Nov 8th, 2021, 06:59 PM

Dating in the City of Love

By Julia Dudley
Image credit: Unsplash
Decoding the difference between dating cultures in Paris and the United States

Since moving to Paris this summer, I have thoroughly enjoyed my dating exprience. The pace is different, the people are different, and the dates are even better. 

There is always the fantasy that the grass being greener on the other side — the other side being Europe, compared with the not-so-great side back home in the United States. But what exactly makes dating in Paris so much better than my experiences in New York and Boston?

The romantic aura of Parisian accents could be one answer, though linguistic studies have shown that an individual’s perception of accents comes from cultural and social associations rather than just the sound the accent itself. When imagining British royalty, one thinks posh, wealthy, educated. When you hear a proper London accent, one associates it with intelligence and class. Whereas when hearing a French or Spanish accent, one thinks of romance because of associations with these the cultures of these countries.

Image credit: Unsplash, by Kamala Bright

Paris is known as the “city of love,” making it hard not to fantasize about how romantic Parisians are because of the vibe that Paris gives off. Personally, I am drawn more towards someone with a foreign accent than to someone with an American dialect. It's not just because the latter is my mother tongue, hence familiar, but also a foreign accent’s attractiveness has to do with the idea that a person has a different cultural and geographical background. It conveys a different life experience. It holds out the promise of something unknown.

Although I have only been in Paris for about two months now, I have met some truly interesting people. Alex is a helpful, charismatic, and handsome graduate student at Sciences Po whom I met within the first week of moving here. He is charming but humble. And for someone who works in finance, he's the complete opposite of the finance "bro" you would expect to find on Wall Street. Our first date was at a cute café not far from my neighborhood. He knew I had just moved and was still getting my bearings, which I thought was considerate. On a good first date, the wine flows and the conversation is electric. When we found ourselves finally checking our phones for the time, he picked up the tab and walked me home.

In the past, I had experienced the opposite. I've seen the classic pocket pat-down followed by, "oh man, it looks like I forgot my wallet!" and then I was left at the restaurant to call my own cab. In Paris it's different. A few dates down the line after getting to know each other better, Alex and I went to Le Scossa in the 16th arrondissement where we had a delicious dinner. Walking off the meal afterwards, we were approaching the Arc de Triomphe when we found a bench to snuggle on and admire the wrapped art installation and the illuminated Champs-Élysées. It was here, in front of the iconic triumphal arch, that we had our first kiss. It was perfectly timed, overwhelmingly romantic, and a nice bow on top of the evening. 

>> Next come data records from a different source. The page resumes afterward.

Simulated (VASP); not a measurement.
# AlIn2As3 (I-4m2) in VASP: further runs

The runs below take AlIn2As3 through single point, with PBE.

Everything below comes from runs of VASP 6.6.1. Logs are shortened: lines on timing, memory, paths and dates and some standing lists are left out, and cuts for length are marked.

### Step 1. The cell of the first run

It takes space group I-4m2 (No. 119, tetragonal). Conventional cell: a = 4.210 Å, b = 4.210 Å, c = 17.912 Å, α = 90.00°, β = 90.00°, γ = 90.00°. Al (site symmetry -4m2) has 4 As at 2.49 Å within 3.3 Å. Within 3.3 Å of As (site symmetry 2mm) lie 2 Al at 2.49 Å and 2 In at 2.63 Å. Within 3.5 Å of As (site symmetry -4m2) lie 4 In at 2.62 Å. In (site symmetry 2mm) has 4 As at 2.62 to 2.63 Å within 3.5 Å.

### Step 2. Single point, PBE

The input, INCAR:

Among the many qualities that I like about Alex, aside from his good looks and cute French/North American accent, is how culturally diverse he is. With a diverse family background grown up in Dijon, and then going to university and working in Canada before moving to Paris for his Master's degree, he has had many experiences different from mine. He has had to learn new languages and adapt to vastly different living environments while maintaining a cool and collected attitude. It was especially helpful while I was getting settled into my apartment and was setting up my WiFi and dealing with electricity issues.

As cliched as it may seem, Alex has been the knight in shining armor who has gone above and beyond to help me no matter what the issue — not something I can say about previous guys I have dated back home in the United States, or even my male friends for that matter. Alex has helped me adjust to the new ways things are done in Paris, and shown me that not everything is done the "American Way" — fast, aggressive, the customer is always right. 

Image credit: Unsplash, by Christine Roy

In contrast to France, in the United States dating has been largely taken over by hook-up culture and dating-app ghosting. This is not the case in Paris. Dating apps are prevalent here, and a great way to meet people, but the connotation is not the same. From my experience and those of my inner circle, the French are not so willy-nilly about who they befriend, let alone who they decide to start “seeing.” Friendships develop with time and so do relationships.

Yes, there is hook-up culture, but it is not so prevalent in Paris. Alex and I had gone on four dates before he had even attempted to kiss me, something that I was not used to in my previous dating life. In the United States, if a first date goes well you expect it to be sealed with a goodnight kiss. Paris offers a nice change of pace. By removing the physical aspect, you can make a better connection and really get to know someone for their personality.

Another difference between dating culture in the US and Paris is "PDA" — or public displays of affection. Paris is famous for lovers showing their admiration for their partner in public. Kissing is not considered to be vulgar or excessive. In the United States, PDA is deemed taboo, something that is best left at home.

I can't entirely agree with this. You should be able to be affectionate with a partner (obviously, to a certain extent, some things should be done at home) without people judging you. Paris is a city that has even gone so far as to have Le Pont des Arts become the "Love Lock Bridge" where lovers write their initials on a lock, secure it to the fencing on the bridge, and throw the key into the Seine as a way to show eternal love. 

Photograph From Unsplash By: omersukrugoksu

The experience has been an interesting one and is something that is part of moving to Paris. Of course, not every person you go on a date with is “the one,” but it's a great way to make new friends. I have found that when a date does not go well, or there is no chemistry, we remain friendly and even have casual outings. Whereas, in New York or Boston, when a date did not go well there was slim to no chance of ever hearing from that person again, which is fair. Not only that, but as an American who is still and forever will be learning French, being with someone who speaks the local language is a great way to practice your skills and to immerse in the culture. It has been beneficial for my time so far, whether learning colloquial French rather than textbook French, getting my WiFi set up, or practicing ordering a drink correctly.

There is so much more to say about the romantic cultural differences between US and Paris. Still, I would highly recommend putting yourself out there because it adds to the overall experience. Who knows, you could find “the one” in the “city of love.”